Bruce Mitchel Kogut (born 1953) is an American organizational theorist, and Professor of Leadership and Ethics, Director of the Stanford C. Bernstein Center for Leadership and Ethics at the Columbia Business School.[1] [2] He is particularly known for his work on corporate governance, and with Udo Zander on knowledge-based theory of the firm.[3] [4]
Kogut obtained his BA in Political Science in 1975 at the University of California, his MA in International Affairs in 1978 at the Columbia University, New York and in 1983 his PhD at the MIT Sloan School of Management.[5]
After graduation in 1983 Kogut started his academic career at the Wharton School of the University of Pennsylvania as Assistant Professor at the Department of Management, where he got promoted Associate Professor and eventually Chaired Professor. From 1993 to 1995 he was also Director of Wharton's Emerging Economies Programs, and from 1997 to 2000 Associate Dean for its Doctoral Programs. From 1994 to 2002 he also co-directed the Reginald H. Jones Center for Management Policy, Strategy, and Organization. In 2003 he moved to INSEAD, where he was appointed the Eli Lilly Chair in Innovation, Business and Society. From 2004 to 2006 he was also Scientific Director at the EIASM in Brussels, and from 2005 to 2007 founding Director of Insead Social Entrepreneurship Program. Since 2007 back in the United States he is Sanford Bernstein Chaired Professor at the Columbia Business School.[5]

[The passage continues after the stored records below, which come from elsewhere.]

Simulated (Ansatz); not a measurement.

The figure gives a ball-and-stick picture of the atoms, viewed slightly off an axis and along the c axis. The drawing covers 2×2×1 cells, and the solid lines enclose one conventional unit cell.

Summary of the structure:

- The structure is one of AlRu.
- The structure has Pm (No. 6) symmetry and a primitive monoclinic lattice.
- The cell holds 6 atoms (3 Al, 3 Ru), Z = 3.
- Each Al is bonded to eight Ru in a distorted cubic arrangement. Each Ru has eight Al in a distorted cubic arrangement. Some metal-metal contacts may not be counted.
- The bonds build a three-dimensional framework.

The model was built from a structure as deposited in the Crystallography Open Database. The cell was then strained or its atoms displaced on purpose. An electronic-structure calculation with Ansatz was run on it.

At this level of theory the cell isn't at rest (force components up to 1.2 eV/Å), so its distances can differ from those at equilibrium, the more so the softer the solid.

Kogut's research interests are in the field of "comparative and economic sociology, strategy, comparative methods, social entrepreneurship, and governance."[5]
Kogut teaches courses on Governance, Governance and Ethics, and Business Strategies and Solving Social Problems and holds a courtesy affiliation in the Department of Sociology at Columbia University.[6]